Integration: Proof of Sine Powers Int. Formula

In summary, using the reduction formula and repeatedly applying it, we can prove that for even powers of sine, the integral from 0 to pi/2 is equal to the product of odd numbers over the product of even numbers, multiplied by pi/2.
  • #1
DivGradCurl
372
0
Prove that, for even powers of sine,

[tex]\int _0 ^{\pi /2} \sin ^{2n} x \: dx = \frac{1\cdot 3\cdot 5\cdot \cdots \cdot (2n-1)}{2\cdot 4\cdot 6\cdot \cdots \cdot 2n} \frac{\pi}{2}[/tex]

Here's what I've got:

The reduction formula

[tex]\int \sin ^n x \: dx = -\frac{1}{n}\cos x \sin ^{n-1} x + \frac{n-1}{n}\int \sin ^{n-2} x \: dx \qquad n \geq 2 \mbox{ is an integer}[/tex]

allows us to obtain

[tex]\int _0 ^{\pi /2} \sin ^{2n} x \: dx = \left. -\frac{1}{2n} \cos x \sin ^{2n-1} x \right] _0 ^{\pi /2} + \frac{2n-1}{2n} \int _0 ^{\pi /2} \sin ^{2n-2} x \: dx[/tex]

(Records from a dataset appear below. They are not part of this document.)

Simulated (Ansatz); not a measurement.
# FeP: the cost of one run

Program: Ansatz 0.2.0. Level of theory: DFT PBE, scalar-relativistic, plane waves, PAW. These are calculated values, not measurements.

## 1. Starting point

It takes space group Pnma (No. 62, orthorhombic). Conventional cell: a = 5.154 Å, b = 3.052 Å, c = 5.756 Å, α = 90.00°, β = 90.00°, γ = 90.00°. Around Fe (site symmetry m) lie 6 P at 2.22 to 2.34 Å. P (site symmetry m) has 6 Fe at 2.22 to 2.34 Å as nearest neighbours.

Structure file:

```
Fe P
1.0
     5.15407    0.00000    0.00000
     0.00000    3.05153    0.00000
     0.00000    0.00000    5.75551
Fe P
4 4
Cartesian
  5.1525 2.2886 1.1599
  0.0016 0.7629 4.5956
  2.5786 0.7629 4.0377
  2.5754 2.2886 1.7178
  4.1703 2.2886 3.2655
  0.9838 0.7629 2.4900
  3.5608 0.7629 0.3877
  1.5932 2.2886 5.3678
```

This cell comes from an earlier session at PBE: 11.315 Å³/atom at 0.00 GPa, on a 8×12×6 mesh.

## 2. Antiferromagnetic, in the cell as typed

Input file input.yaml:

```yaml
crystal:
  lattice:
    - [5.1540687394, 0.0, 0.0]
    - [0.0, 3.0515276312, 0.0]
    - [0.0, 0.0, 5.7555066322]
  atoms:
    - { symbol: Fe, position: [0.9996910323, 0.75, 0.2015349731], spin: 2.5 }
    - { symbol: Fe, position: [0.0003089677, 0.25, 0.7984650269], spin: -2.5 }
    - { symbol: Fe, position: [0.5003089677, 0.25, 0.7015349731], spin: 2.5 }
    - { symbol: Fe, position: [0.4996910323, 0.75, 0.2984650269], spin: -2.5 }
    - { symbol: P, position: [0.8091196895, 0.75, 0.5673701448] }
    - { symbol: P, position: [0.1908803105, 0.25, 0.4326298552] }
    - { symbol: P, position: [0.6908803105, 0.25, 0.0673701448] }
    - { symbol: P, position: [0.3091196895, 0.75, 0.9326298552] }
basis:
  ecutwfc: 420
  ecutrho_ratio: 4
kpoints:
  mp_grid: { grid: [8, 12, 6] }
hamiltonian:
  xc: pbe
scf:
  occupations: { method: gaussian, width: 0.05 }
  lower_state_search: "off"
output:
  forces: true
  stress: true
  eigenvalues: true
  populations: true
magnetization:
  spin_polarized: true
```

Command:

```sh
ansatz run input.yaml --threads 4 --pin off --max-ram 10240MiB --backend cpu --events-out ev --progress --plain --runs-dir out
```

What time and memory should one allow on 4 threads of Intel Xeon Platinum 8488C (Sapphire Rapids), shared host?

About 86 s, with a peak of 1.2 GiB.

[tex]\int _0 ^{\pi /2} \sin ^{2n} x \: dx = \frac{2n-1}{2n} \int _0 ^{\pi /2} \sin ^{2n-2} x \: dx[/tex]

[tex]\int _0 ^{\pi /2} \sin ^{2n-2} x \: dx = \frac{2n-3}{2n-2} \int _0 ^{\pi /2} \sin ^{2n-4} x \: dx [/tex]

[tex]\int _0 ^{\pi /2} \sin ^{2n-4} x \: dx = \frac{2n-5}{2n-4} \int _0 ^{\pi /2} \sin ^{2n-6} x \: dx [/tex]

Hence, we can deduce that

[tex]\int _0 ^{\pi /2} \sin ^{2n} x \: dx = \frac{(2n-1)\cdot (2n-3)\cdot (2n-5)\cdot \cdots \cdot 5\cdot 3\cdot 1}{2n \cdot (2n-2)\cdot (2n-4)\cdot \cdots 6 \cdot 4\cdot 2}[/tex]

As you can see, I've missed the [tex]\frac{\pi}{2}[/tex] from the statement above. I double-checked my solution, but I can't tell where the mistake is.

Any help is highly appreciated.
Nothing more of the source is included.